I got home a few weeks ago to face awful criticism. My wife said, “You reek of garlic!” It’s true I’d been to an Italian restaurant for lunch and had a breadstick or two, but the garlic in the bread was something I didn’t detect. As Robert Burns wrote, “Would some Power give us the gift to see ourselves as others see us.” Burns wrote his poem after he saw a louse on a lady’s bonnet at church and thought how horrified she’d be if she knew the parasite was crawling on her.
All in all, it’s much better to smell of garlic than to host a parasite.
Nevertheless, I had a decision to make—either enjoy my wife’s company or give up breadsticks. I really love breadsticks, but the choice wasn’t hard to make.

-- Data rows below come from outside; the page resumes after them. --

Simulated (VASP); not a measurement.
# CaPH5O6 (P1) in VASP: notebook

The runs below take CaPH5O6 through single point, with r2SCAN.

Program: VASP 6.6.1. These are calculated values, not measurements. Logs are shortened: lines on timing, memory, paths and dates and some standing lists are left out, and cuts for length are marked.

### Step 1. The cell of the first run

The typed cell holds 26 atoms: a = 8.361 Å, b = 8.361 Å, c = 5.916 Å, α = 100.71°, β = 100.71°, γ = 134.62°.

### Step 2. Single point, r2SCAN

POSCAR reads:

I told this story at church lately and we all had a good laugh. But I shared it in the context of a message on worthy goals. For a worthy family goal, I asked the women to tune out for a minute while I spoke to the men.
The Apostle Paul gave two straightforward words to men in the book of Ephesians. “Fathers, bring up your children in the discipline and instruction of the Lord” he wrote in chapter six. It’s always been God’s intention that the man be spiritual priest of the household. It’s the man’s job to be sure children receive religious instruction. Of course, countless women have taken up the slack when men haven’t lived up to this ideal, but the ideal is real, nonetheless.
Many men in my age group look back with regret to the time our children were young. We were so busy with work responsibilities that we didn’t give enough time to our children who now are grown and away. We wished we’d done better. But we “seasoned citizens” also know our gracious God has given us another chance with grandchildren. We can tell them they’re special, love them and pray for them. We can be their parents’ best partners in raising their children.
Paul also instructed husbands to “love your wives as Christ loved the church” (Ephesians 5:25). This exhortation is in the context of the wife being in submission to the husband—a passage of some interpretive difficulty. But I can’t autocratically instruct my wife to submit if I ignore my part of the contract. To me is given he seemingly-impossible task of loving her just like Jesus loved his church. He loved his church enough to die for her.
Giving up breadsticks is probably one-one hundredth of one percent of my duty to love my wife as Christ loved his church. But it is that.